# GillespieSSA2: 'GillespieSSA2': Gillespie's Stochastic Simulation Algorithm... In GillespieSSA2: Gillespie's Stochastic Simulation Algorithm for Impatient People

## Description

GillespieSSA2 is a fast, scalable, and versatile framework for simulating large systems with Gillespie's Stochastic Simulation Algorithm (SSA). This package is the spiritual successor to the GillespieSSA package originally written by Mario Pineda-Krch.

## Details

GillespieSSA2 has the following added benefits:

• The whole algorithm is run in Rcpp which results in major speed improvements (>100x). Even your propensity functions (reactions) are being compiled to Rcpp!

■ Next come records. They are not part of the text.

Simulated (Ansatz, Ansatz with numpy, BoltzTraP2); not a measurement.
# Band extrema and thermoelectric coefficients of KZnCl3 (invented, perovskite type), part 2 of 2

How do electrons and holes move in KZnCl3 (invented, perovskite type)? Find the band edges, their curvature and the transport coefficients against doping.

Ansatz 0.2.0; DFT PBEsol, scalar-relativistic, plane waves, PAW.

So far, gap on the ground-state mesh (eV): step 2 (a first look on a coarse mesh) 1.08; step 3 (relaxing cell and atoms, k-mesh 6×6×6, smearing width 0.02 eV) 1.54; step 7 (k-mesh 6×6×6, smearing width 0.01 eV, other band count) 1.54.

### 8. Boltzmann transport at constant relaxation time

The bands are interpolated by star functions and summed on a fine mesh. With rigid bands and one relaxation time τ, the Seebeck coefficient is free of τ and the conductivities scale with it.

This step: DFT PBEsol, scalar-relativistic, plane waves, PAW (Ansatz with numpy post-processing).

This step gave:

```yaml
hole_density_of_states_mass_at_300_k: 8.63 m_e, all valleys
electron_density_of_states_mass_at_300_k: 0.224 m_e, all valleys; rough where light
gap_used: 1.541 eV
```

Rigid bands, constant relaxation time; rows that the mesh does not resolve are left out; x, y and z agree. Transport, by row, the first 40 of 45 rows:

• Parameters and variables have been renamed to make them easier to understand.

• Many unit tests try to ensure that the code works as intended.

The SSA methods currently implemented are: Exact (ssa_exact()), Explicit tau-leaping (ssa_etl()), and the Binomial tau-leaping (ssa_btl()).

## The stochastic simulation algorithm

The stochastic simulation algorithm (SSA) is a procedure for constructing simulated trajectories of finite populations in continuous time. If X_i(t) is the number of individuals in population i (i = 1,...,N) at time t, the SSA estimates the state vector X(t) = (X_1(t),...,X_N(t)), given that the system initially (at time t_0) was in state X(t_0) = x_0.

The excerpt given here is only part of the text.